An implementation of model parallel autoregressive transformers on GPUs, based on the Megatron and DeepSpeed libraries

https://www.eleuther.ai/

Apache License 2.0

6.94k stars 1.01k forks source link

Hosted Github Runners for CI #531

Open Mistobaan opened 2 years ago

Mistobaan commented 2 years ago

Overview

In order to test effectively any changes to the codebase using the full cuda / mpi / apex stack of the repository, it would be nice to dedicate some resources of the cluster to hosted runners similar in how deepspeed tests its own code base.
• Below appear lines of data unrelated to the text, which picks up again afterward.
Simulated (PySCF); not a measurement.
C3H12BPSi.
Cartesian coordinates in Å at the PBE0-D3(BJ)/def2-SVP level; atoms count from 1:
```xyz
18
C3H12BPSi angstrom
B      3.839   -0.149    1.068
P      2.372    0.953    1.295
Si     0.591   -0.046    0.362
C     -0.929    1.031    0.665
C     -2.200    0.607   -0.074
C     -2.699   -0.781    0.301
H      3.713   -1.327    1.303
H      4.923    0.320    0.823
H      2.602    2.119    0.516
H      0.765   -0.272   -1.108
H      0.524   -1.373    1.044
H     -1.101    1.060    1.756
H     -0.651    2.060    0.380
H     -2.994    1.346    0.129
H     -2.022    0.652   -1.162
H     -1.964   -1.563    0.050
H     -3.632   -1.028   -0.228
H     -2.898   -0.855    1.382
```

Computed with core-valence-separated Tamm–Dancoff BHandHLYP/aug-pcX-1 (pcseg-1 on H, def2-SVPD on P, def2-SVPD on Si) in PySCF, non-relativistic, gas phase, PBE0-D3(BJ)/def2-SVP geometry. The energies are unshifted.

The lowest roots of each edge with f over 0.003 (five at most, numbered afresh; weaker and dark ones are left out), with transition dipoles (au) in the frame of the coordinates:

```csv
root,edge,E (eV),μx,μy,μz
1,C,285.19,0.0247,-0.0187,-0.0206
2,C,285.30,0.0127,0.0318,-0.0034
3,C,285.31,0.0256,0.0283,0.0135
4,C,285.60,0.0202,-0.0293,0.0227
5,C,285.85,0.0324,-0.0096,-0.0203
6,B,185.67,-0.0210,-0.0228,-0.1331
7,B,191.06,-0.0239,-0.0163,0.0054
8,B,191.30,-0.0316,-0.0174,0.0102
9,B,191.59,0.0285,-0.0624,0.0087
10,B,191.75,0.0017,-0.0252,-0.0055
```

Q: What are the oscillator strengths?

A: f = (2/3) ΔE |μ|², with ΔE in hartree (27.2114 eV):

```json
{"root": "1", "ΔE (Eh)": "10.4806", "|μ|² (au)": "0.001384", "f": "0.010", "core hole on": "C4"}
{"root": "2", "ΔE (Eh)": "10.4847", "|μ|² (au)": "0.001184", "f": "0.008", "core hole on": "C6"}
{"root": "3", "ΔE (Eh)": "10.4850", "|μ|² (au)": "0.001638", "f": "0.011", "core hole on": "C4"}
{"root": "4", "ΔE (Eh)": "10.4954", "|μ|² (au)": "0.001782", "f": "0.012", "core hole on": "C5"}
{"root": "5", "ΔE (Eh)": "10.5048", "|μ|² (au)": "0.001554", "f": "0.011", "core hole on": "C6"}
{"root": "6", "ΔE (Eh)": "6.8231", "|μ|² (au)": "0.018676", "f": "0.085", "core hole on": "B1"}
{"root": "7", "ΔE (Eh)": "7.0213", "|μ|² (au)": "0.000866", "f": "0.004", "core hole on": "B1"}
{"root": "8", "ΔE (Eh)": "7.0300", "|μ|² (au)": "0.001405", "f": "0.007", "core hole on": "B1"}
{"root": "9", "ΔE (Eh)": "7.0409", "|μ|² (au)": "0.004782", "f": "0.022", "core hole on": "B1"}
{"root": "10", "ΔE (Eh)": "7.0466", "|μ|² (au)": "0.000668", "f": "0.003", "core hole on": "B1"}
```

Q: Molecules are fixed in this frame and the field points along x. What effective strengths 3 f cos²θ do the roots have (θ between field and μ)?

[ ] check the feasibility in terms of hardware resources. Even a spot instance should be enough.
[ ] create the github workflow

StellaAthena commented 2 years ago

This is something we should be able to set up in the next couple weeks. Are you familiar with setting up such a hosted runner?

Mistobaan commented 2 years ago

I can figure out the details, it really depends on what hardware we have available, if cloud / bare metal or k8s.

StellaAthena commented 2 years ago

I can figure out the details, it really depends on what hardware we have available, if cloud / bare metal or k8s.

k8s, building from a Docker file. There’s info on our Docker file here

StellaAthena commented 2 years ago

@Mistobaan Based on our recent conversations, I'm currently under the impression that the code works and now we just need to allocate a dedicated GPU cluster and set up the CI. Is that correct? If so, I can set up a dedicated GPU cluster and we can start testing the CI.